I've thought a lot about story and my love of it and fear if it and feelings of not understanding it and wanting to understand it. I've often felt intimidated or confused when film makers say that they're storytellers. "I'm a storyteller. I tell visual stories. I just love stories."
I do too. Don't get me wrong. I love movies and stories of every type. Something about the way my mind interprets the world I haven't always know what story is made up of. All the "plot points" all the "beats" the "act one-two-three" and don't get me started with the "point of no return". It's all tools and words and systems that have been confusing to me. I've read the books. "Screenplay" by Syd Field. "Story" by Robert McKee. "Three Uses of a Knife" by David Mamet. I've really delved and searched. "Poetics" for god's sake. But what does it all mean?

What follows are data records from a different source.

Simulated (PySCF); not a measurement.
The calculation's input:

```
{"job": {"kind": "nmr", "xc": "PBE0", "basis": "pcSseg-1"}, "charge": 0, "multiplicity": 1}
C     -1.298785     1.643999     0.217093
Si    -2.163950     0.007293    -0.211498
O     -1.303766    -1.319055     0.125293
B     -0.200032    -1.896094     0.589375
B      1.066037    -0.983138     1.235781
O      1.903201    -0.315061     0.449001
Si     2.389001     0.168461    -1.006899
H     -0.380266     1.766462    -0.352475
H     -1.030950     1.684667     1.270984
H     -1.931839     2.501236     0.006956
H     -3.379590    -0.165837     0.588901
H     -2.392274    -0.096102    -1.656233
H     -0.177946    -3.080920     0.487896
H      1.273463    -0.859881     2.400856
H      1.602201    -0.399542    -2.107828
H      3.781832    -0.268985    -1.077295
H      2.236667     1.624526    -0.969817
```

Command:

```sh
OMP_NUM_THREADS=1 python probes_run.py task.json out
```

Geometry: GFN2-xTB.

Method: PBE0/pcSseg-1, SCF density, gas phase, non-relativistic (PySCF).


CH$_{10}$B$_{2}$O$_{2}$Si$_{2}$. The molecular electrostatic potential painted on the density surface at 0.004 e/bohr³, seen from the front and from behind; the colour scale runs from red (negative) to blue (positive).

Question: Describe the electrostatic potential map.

As I've started making these short films - the little 10-30 second ones I've been posting on facebook and Instagram and now cataloging on YouTube - I've had to ask what makes this diffrent from a photograph? How is this not just a picture? Just a portrait of an instant? A long portrait? I don't want to do just a sitting portrait. While nice, I think a photograph does it just as well if not better. So what is needed for it to be a film, and therefor have a story? A narrative?
I came up with these two things.
Hero.
It has to have a single subject. I directed a food photography workshop and the main takeaway I got from the excellent instructors was: choose a hero on the plate. They did a shoot of a bowl of chili and there was some garnish and a nice bowl and a nice table and nice light. But the instructor was very clear and unapologetic about taking about about five beans from the chilli and washing them and looking at them and deciding which was her favorite. Which was the hero? Then she placed those beans back in carefully and angled on the hero. Made sure that as the pictures started rolling the hero was clear.
So, that was back to photography, but it applies. Choose a hero of the story and don't forget who it is.
Now, what's the second thing that's needed?
Change.
Change is the crucial part that makes it an art in time. Tarkovsky - my favorite director - was famous for his long takes. He disagreed with Eisenstien and his theory of montage (editing creates meaning) feeling that deeper understanding of a moment comes from saturation over time during single takes (saturation creates meaning). What this means for him is tons of beautiful long tracking shots through forests, over streams, into the dark shadows of a bedroom as the hero, almost obscured from in the darkness, falls asleep. And into a dream. His memoir/book of essays is called "Sculpting in Time". In this way film is a temporal art. Like music, like dance. It requires duration to experience the change.
So in a single shot he achieves change. Hero, change.
That's what I'm trying to do in my small films. Single shot, hero, change. Even if subtle.
Because here's what it all boils down to, as far as I can tell. A story is the journey of a caterpillar to a butterfly. That's it. That's all I can really see as true. The hero caterpillar her begins the story, and is transformed through time in the unity of space into a hero caterpillar.
And what I love about this butterfly metaphor is that it implies the development into its essential self. Into it's deeper self. It's destiny. It packs in all the humanistic developmental excitement I could want in a single image. Luke Skywalker begins a caterpillar, farm boy who doesn't know what his life means, he ends a Butterfly: master of the force and reclaimer of his family's destiny. The stop light begins red, a caterpillar hero, it turns green: butterfly. A leaf begins frontlit, caterpillar, ends backlit and ecstaticly revealing it's inner composition: butterfly.
I like subtle. I think for me the essential guide is: if this is the caterpillar, when is the butterfly?